The true value of ‘Sungold’ may be as a landscape plant--especially when contrasted with solid-green shrubs. Variegated shrubs make dramatic accents in the garden, but not that many are available. This lemon would also make a fascinating hedge, with the thorns typical to most lemons making it close to impenetrable.

Lemons attain a height of 20 feet or more if grown on their own roots. Most often, however, they are grown on Rubidoux trifoliate orange roots, which tends to reduce their size by 40%; usually this is what you get labeled “dwarf.” ’Sungold’ is being grown on the trifoliate roots; it can be expected to grow to about 10 to 12 feet in time. Pruning will keep it smaller, as will growing it in a container. Containers, even large ones, tend to keep citrus at about five feet.

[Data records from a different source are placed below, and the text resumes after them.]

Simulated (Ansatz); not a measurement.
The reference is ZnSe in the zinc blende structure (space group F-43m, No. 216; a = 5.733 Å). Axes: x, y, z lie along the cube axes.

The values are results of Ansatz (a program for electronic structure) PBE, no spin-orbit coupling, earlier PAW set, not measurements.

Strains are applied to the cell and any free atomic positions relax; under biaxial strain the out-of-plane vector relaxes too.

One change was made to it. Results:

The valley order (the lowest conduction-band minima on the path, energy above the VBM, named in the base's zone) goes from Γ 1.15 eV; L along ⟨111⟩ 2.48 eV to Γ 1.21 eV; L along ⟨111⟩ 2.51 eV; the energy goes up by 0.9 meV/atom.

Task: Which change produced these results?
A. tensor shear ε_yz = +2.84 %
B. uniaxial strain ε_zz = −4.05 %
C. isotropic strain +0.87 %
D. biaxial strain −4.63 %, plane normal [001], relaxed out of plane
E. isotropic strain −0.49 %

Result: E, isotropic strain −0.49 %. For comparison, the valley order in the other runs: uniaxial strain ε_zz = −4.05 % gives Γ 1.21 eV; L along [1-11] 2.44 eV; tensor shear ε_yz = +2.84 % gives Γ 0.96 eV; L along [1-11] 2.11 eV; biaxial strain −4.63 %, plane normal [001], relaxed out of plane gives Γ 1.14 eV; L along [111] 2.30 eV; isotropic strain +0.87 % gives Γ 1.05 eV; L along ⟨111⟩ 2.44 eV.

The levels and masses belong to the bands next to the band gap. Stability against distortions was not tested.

‘Sungold’ is not yet common at nurseries, but it is available. One grower will sell retail: Walker-Vice Nursery, 11050 Mystery Mountain Road, Valley Center (in San Diego County); telephone (619) 749-1615. Now might be a very good time to start your own little grove. Bob Vice warns that citrus of all kinds will be in limited supply this year because of the severe freezes last December and that the price of lemons in markets is going to be high. ‘Sungold,’ Vice says, is a little hardier in the cold than ‘Eureka’ lemons are.

Most lemons (and limes) should be pruned once a year--preferably in March, says Don Durling of Durling’s Nursery in Fallbrook. Because the fruit is produced on old growth, pruning doesn’t discourage fruiting, but it does keep the trees in line. All commercial lemon groves are pruned once, or even twice, a year.